Of course I had to blog about the choreographed Amazon “announcement” over the weekend of something called “Amazon Prime Air,” a purported program-in-process to send drone aircraft to the doorsteps of the citizenry bringing all manner of wealth and riches in the form on online-placed orders. If that’s not a move toward drone-run freight, I don’t know what is.
We’ve of course speculated on various in-U.S. drone uses on the blog and elsewhere on OverdriveOnline.com from time to time — from Phil Madsen’s DOT drones to space freight-hauling to more recent wonders at the future of driverless-auto technology — but none of these has been backed by a retailing juggernaut’s somewhat official announcement.
So, the million-dollar question: Any chance “Amazon Prime Air” drones will be taking scads of that last-mile freight off straight trucks and panel vans in the near future? Not hardly, according to Wired writer Marcus Wohlsen, who wrote this aptly titled story yesterday (here’s that title: “Even if the Feds Let Them Fly, Amazon’s Delivery Drones Are Still Nonsense”).
Wohlsen’s piece dubs Prime Air Amazon’s “unmanned aerial publicity machine,” representing little more than Charlie Rose and 60 Minutes‘ complicity in a hype effort aimed at dominating airwaves heading into so-called “Cyber Monday.” (Which was yesterday, drat — anybody get any good online discounts?)
But I suppose we’ll see. Any chance such a program will ever make sense?
CSA fix in the works, or just a small kink in the armor
Speaking of drones, a commenter under the news yesterday about the Federal Motor Carrier Safety Administration’s finally released plan to deal with the problem of adjudicated citations in the Compliance, Safety, Accountability safety scoring system (violations for which a citation is written and that a court later throws out have remained as a contributing factor in carriers’ CSA scores/on driver PSPs) responded to another who spoke quite negatively on the subject of government: “Be careful. They will drone attack you if you make them mad.”
Jokes aside, the Federal Register notice on the CSA DataQs change (open for comment now) does at least address what exactly states should do with violations associated with a citation reversed or thrown out by the court — it requires them either to be removed from the CSA scoring system or, if the conviction is on a related but different charge, changed to the lowest point value possible in whatever BASIC, more or less.

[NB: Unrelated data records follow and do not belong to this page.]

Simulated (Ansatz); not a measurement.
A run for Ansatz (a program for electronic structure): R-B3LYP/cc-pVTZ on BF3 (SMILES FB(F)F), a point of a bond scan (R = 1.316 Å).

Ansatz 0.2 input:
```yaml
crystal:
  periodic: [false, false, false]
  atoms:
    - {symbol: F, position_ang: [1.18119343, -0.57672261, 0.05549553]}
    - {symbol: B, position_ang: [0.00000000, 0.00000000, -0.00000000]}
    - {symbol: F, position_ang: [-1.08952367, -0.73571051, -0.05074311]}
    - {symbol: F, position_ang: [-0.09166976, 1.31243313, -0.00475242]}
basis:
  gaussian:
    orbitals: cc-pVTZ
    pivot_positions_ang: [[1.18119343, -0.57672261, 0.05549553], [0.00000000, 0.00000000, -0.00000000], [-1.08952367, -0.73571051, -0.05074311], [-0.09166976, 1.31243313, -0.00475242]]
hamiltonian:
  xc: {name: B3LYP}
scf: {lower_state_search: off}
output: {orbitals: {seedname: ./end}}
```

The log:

The old practice to insist on a ticket for violations in order to fight them in court, thus, will mean something for the first time relative to CSA once this practice is in place. The problem, however, is one some commenters were quick to notice among some of the applause that went up with this news. CSA is still here, after all — any violation received more or less automatically still goes directly into carrier safety scores in the BASICs, and onto driver PSP reports, and after the court system catches up with it, if it is dismissed or reversed by said court system, it’s still not the state or federal government’s responsibility to to remove it — carriers will still have to file that DataQ challenge to get it gone for good.
The data systems tracking our lives and businesses, in the end, require much more of our attention and time than any airborne threat, wouldn’t you say?